US Supreme Court upholds Trump’s travel ban
The US Supreme Court on Tuesday upheld President Donald Trump’s controversial order which prevents the nationals of several Muslim-majority nations from entering the country.
The nine-judge court voted 5-4 in favour of the ban.
“The proclamation is expressly premised on legitimate purposes: preventing entry of nationals who cannot be adequately vetted and inducing other nations to improve their practices,” Chief Justice John G Roberts wrote for the majority opinion. “The text says nothing about religion.”
Trump called the ruling “a tremendous victory for the American people and the Constitution”, saying in a statement that the court had “upheld the clear authority of the President to defend the national security” of the US.
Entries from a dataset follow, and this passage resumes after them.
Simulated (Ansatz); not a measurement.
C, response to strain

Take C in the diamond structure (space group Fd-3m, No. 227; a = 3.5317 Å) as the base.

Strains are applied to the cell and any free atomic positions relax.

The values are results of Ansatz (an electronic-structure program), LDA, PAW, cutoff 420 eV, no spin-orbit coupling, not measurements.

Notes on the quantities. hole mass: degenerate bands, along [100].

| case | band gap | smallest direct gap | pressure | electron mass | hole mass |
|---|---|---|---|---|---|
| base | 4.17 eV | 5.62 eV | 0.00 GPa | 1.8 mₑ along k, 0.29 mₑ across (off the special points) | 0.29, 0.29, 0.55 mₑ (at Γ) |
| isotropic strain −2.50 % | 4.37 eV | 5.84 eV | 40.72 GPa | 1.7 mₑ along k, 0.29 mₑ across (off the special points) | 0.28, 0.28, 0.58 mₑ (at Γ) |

His statement said: “This ruling is also a moment of profound vindication following months of hysterical commentary from the media and Democratic politicians who refuse to do what it takes to secure our border and our country.”
The order restricts the entry of people from Iran, North Korea, Syria, Libya, Yemen, Somalia and Venezuela. Chad was originally on the list but was removed after having met baseline security requirements.
Trump had announced his first travel ban through a hastily drafted executive order just a week after taking office in January 2017, triggering a global uproar. That order and the subsequent two were all struck down by lower courts. Tuesday’s Supreme Court ruling reverses that decision.
Rights groups immediately criticised the ruling.
The American Civil Liberties Union said the ruling will “go down in history as one of the Supreme Court’s greatest failures”.
Neal Katyal, an Indian-American Supreme Court lawyer who represented the state of Hawaii and other challengers, said he’s disappointed with the decision, adding that Trump should not to take the ruling as “approval to continue attacking our Constitution”.
Even dissenting judges voiced their disapproval. “Based on the evidence in the record, a reasonable observer would conclude that the Proclamation was motivated by anti-Muslim animus,” Supreme Court justice Sonia Sotomayor wrote in the dissent opinion.
Tom Perez, the chairman of the Democratic National Convention, did not criticise the court, choosing to focus on the travel order. He said: “Discrimination is not a national security strategy, and prejudice is not patriotism. Let’s call this ban for what it is: an outright attack on the Muslim community that violates our nation’s commitment to liberty and justice for all.”